We joined them for a delicious potluck brimming with food like mutton stew (butchered the day before), elk posole, Indian fry bread, and some amazing corn and squash. No one left hungry! We were sorry that we didn't get to try Hank's famous tumbleweed soup (the plant below the what tumbleweed looks like before it tumbles...it's supposed to taste great!)


We drove back through beautiful red rock scenery, in the monument area. Everywhere you look it is gorgeous!



Thursday, December 30, 2010

Merry Christmas....to our guests from Japan


On Christmas Eve we had four visitors from Japan arrive at our home in Oceanside CA.

They had arranged to come for a two night stay with us through an organization called SERVAS.
organization promotes world peace through travelers staying in people's homes and exchanging stories and life experiences. Servas is an international, non-governmental, multicultural peace association run by volunteers in over 100 countries. Founded in 1949 by Bob Luitweiler as a peace movement, Servas International is a non-profit organization working to build understanding, tolerance and world peace. Dick had been involved with SERVAS many years ago, and we both decided that we would very much like to be a host home.

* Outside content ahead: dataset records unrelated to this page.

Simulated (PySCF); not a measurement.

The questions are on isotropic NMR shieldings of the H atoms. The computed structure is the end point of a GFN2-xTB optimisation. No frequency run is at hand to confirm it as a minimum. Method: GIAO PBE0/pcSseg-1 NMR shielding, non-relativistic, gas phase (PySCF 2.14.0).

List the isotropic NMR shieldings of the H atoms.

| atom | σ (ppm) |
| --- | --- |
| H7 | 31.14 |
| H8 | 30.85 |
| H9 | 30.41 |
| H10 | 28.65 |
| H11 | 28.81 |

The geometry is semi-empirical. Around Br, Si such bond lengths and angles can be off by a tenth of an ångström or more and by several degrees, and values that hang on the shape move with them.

Our guests this Christmas were a wife, Tomoko, and husband, her sister, Sonoko, and their 92 year old mother. They live in Koyoto, Japanese and all love to travel and have done so extensively.

Hosting them during our Christmas holiday gave us the chance to think deeply about what the holiday mean to us, and what were the really essential parts of it that we could share with international visitors.


We picked them up from the train station, went out to eat lunch at an old style American diner for cheeseburgers, off to the beach and then the botanical gardens....sounds pretty traditional so far, huh?

Okay, then , after dinner, we offered them the chance to make gingerbread houses, which the two sisters excelled at. This was a great artistic process.

The next day, we did a cooking show of how to make turkey, stuffing, pumpkin pies...the whole works. Then our Mexican-American friends Sandra and Ramon arrived. An additional opportunity to have cross cultural discussions.

Evening brought the chance to Christmas stockings, storytelling and a lot of fun. Everyone went to bed tired, but happy. Merry Christmas to all and to all a good night.





Sunday, October 17, 2010

Multicultural fun with friends



We spent a lovely day with friends out in the countryside with a couple from Mexico originally, a couple form South America (wife from Germany), sister-in-law South American married to a Japanese man, their daughter who married a Mexican man, grandson who was born in Germany then moved to England and now lives in New Zealand. How much fun is that! We love our life and all of the diverse and interesting people in it.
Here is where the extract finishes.